Find out why we are campaigning for public bodies to be able to take into account the tax behaviour of companies like Amazon who are bidding for their contracts.

Ethical Consumer's Amazon campaign has one ask for UK political parties in the 2024 election year.

This is to change the law to allow public authorities to take into account responsible tax conduct when awarding government contracts.

Around £300 billion of public money is spent annually with external suppliers by the government, UK local authorities and other public bodies like the NHS. Research shows that nearly 20% of this spend goes to companies with obvious links to tax havens.

In 2023 we learned that, ironically, it was the UK's tax authority (HMRC) which spent the most with Amazon over the last five years (£228 million). This provided 36% of Amazon's public sector revenue. HMRC was followed by the Home Office, which spent £189 million.

The UK government's yearly spending with Amazon is now at around £222 million. According to the GMB which did the research, "99 per cent of identifiable spending was on Amazon Web Services, the company's lucrative internet hosting arm".

We are entering a period when the government will need all the revenue it can get to help fund the just transition to the more sustainable society which we all need.  Funds are needed for a wide range of infrastructure investments from insulating the homes of people in the worst fuel poverty to building new energy grids.

We think it makes no sense for government bodies which need this revenue to be spending it with Amazon and other companies which are working hard to reduce the amount of tax they will pay to the government in the following year.

At present, the law is unhelpful to public sector organisations which want to take tax conduct into account before awarding contracts. This needs to change, and our sister organisation at Fair Tax Foundation has outlined in detail how it thinks the law needs to be amended.

This includes expressly permitting public sector organisations to award more points to companies:

  • (a) with clear policies not to use tax havens for tax avoidance
  • (b) which report publicly their annual income and tax paid in each country in which they operate.

Getting these rules into party manifestos

This is a popular policy with UK voters. UK polling in 2023 found that two thirds of people believed that public procurement should consider the tax conduct of a business before contracts are agreed.

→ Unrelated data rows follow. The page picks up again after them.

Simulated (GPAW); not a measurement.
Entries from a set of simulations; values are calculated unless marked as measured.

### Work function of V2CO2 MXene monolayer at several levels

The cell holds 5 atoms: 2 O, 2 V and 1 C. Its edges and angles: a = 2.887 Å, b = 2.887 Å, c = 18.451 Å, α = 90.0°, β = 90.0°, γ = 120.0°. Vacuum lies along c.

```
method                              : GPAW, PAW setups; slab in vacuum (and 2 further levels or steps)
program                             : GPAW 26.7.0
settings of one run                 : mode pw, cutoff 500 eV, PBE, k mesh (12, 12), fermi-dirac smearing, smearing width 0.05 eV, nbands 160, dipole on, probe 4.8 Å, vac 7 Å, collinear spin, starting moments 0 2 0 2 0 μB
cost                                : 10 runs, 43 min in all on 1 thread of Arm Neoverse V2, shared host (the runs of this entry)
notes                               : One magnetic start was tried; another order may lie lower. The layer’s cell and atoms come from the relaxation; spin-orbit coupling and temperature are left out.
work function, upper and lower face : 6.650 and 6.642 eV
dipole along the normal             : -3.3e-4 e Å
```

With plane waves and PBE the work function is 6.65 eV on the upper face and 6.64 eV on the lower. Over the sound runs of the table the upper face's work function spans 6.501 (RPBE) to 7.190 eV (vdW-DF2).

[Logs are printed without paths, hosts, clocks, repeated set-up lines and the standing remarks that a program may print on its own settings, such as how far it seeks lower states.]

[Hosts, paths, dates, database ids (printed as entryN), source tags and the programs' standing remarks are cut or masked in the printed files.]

At the time of writing (January 2024), the UK's main political parties have not yet published their manifestos, but we plan to keep a track here of any signs of support for this campaign.

The Labour Party

Encouragingly, at the Labour party annual conference in 2022, Angela Rayner (deputy leader at that time) said that, should they be elected, companies receiving contracts would be expected to make commitments to 'shun' tax avoidance and not be registered in tax havens. Firms would also be expected to be open about whether they pay full UK taxes.

What you can do

There are several actions you can take on pressing for change on corporate tax and public contracts:

  • If you are a member of a UK political party you could talk to other members about adopting this as formal policy.
  • If you are not a member of a political party you could contact your MP, or other obvious local candidates, and ask them about this policy too.
  • If you spot any policy developments in this space which we have not yet listed above, do let us know by emailing enquiries[at]
  • If your local authority is not yet signed up to the 'Councils for Fair Tax' declaration, you could contact your local councillor to ask whether they would support this move. The declaration requires councils to "join calls for UK public procurement rules to change so that councils can do more to tackle tax avoidance and award points to suppliers that demonstrate responsible tax conduct."

Background to tax campaign

Ethical Consumer has long called for public purchasing to be used as a lever for more ethical business practice. Our 2019 'manifesto for change' called for parties to 'Ban government contracts with companies engaged in tax avoidance". This time our demands have been reframed to be aligned with others around policies which parties will find more easy to adopt in practice.

Changing the rules around public sector purchasing has always been difficult, not least because most governments have signed corporate-friendly international agreements not to introduce rules which are 'unfair' to corporations.

Prior to Brexit, the main international agreement blocking changes to these rules were EU regulations. Although UK governments since then have talked up how they can now make better law, in practice little meaningful has happened around tax avoidance.

In Europe, there have been some promising discussions but little actual progress. The European Parliament passed a resolution on 26 March 2019 on "financial crimes, tax evasion and tax avoidance". Amongst other things, they asked "the Commission to publish a proposal that would oblige the Member States to ensure that economic operators participating in public procurement procedures comply with a minimum level of transparency regarding tax, in particular public country-by-country reporting and transparent ownership structures."

This is something very similar to the way that the Fair Tax Foundation has framed the request for UK parties this year.